Jay-Z Is Not A Spokesperson For Black Fathers
A New York Daily News piece from writer Joanna Molloy released Friday (January 20) morning erroneously regards Jay-Z’s ode to his daughter Blue Ivy, “Glory,” as an “anthem” to fatherhood, exalting the rapper for expressing joy about the birth of his child via song. In no way, shape or form does the song serve as an instructional guide to fathers—especially African-American fathers, as Molloy alleges in ham-handed fashion.
The Daily News is seemingly proud to be out of touch with reality by tweeting Molloy’s story as a true fact.
“A lot of other babies are going to benefit. Because Jay-Z’s ecstatic reaction to being a dad will be the strongest boost yet to a growing movement in the black community encouraging responsible fatherhood,” writes Molloy in reaction to “Glory” —asserting that Jay-Z is now the spokesperson for Black fathers all of a sudden. Molloy, and other writers, are making much more out of this song than needs to be.

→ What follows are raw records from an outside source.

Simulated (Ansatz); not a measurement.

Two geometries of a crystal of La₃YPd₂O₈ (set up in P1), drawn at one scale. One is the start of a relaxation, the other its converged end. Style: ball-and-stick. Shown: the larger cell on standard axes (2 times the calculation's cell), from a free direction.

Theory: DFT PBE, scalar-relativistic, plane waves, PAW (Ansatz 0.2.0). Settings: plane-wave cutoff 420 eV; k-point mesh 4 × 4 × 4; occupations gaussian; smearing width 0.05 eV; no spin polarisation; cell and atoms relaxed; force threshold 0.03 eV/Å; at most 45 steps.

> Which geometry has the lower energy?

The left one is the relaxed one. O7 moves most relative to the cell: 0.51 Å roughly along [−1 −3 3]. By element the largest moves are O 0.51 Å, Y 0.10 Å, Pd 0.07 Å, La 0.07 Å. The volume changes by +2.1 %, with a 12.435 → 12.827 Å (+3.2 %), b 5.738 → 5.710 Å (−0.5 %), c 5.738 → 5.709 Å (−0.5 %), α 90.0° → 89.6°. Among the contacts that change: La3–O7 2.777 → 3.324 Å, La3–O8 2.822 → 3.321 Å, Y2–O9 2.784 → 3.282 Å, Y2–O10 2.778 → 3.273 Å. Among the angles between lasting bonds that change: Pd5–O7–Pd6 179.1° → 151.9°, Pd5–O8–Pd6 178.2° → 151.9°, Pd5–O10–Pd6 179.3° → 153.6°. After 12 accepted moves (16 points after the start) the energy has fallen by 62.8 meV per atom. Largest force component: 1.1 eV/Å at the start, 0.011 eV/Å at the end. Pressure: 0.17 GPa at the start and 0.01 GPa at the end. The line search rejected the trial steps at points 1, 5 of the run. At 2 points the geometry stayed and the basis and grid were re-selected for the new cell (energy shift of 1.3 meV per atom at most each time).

Nowhere in the song is it heard that Jay is instructing dads on how to do what all fathers should naturally do, which is raise their child lovingly. In fact, he speaks of spoiling his child when she becomes a toddler, a cute thought but not the reality for many fathers and young couples struggling in an unforgiving economic climate. This is not to say that there isn’t a happy moment on the track. Mr. Carter is in full proud daddy mode throughout the Pharell Williams-produced number.
As a fan of Shawn “Jay-Z” Carter’s work over the years, I’ve been subjected to his tales of living lavishly, bedding women and spending countless amounts of cash at a whim as a freewheeling bachelor. Now as a married father alongside R&B diva wife Beyoncé, are we to assume Jay-Z is suddenly the go-to guy for all things fatherhood and marriage related? That would be absurd and anyone with good sense knows this. Do we expect Jay-Z to tailor his message differently, even though it was rumored (and eventually disproven) that he was going to change his tune because of Blue Ivy’s birth?
As reported in the Daily News, single parents, mothers typically, raise 72 percent of black kids according to government statistics. Those of us who grew up in predominantly African-American communities won’t argue the fact that single moms are in high number in those neighborhoods. But for Molloy to say that Black men will all of sudden get off their collective deadbeat behinds because of a saccharine rap song is irresponsible and incorrect.
What black men, and all fathers-to-be, need are tangible examples of fatherhood. There are vast networks of community groups and organizations devoted to connecting fathers to the actual responsibility of fatherhood. Church leaders and the like need to open their doors and be the beacons they should be for fathers who don’t know how to operate as such.
Molloy treats Jay-Z’s joy like it were one of his business properties or an album release, as if Hov is suddenly packaging fatherhood to peddle to the masses as he once did with drugs before his rap career took off. Instead of treating “Glory” as a call to fathers in the Black community, dads should look to leadership far more relatable than a rapper who never once told anyone how to be a parent. Jay-Z is just learning the lessons of fatherhood himself.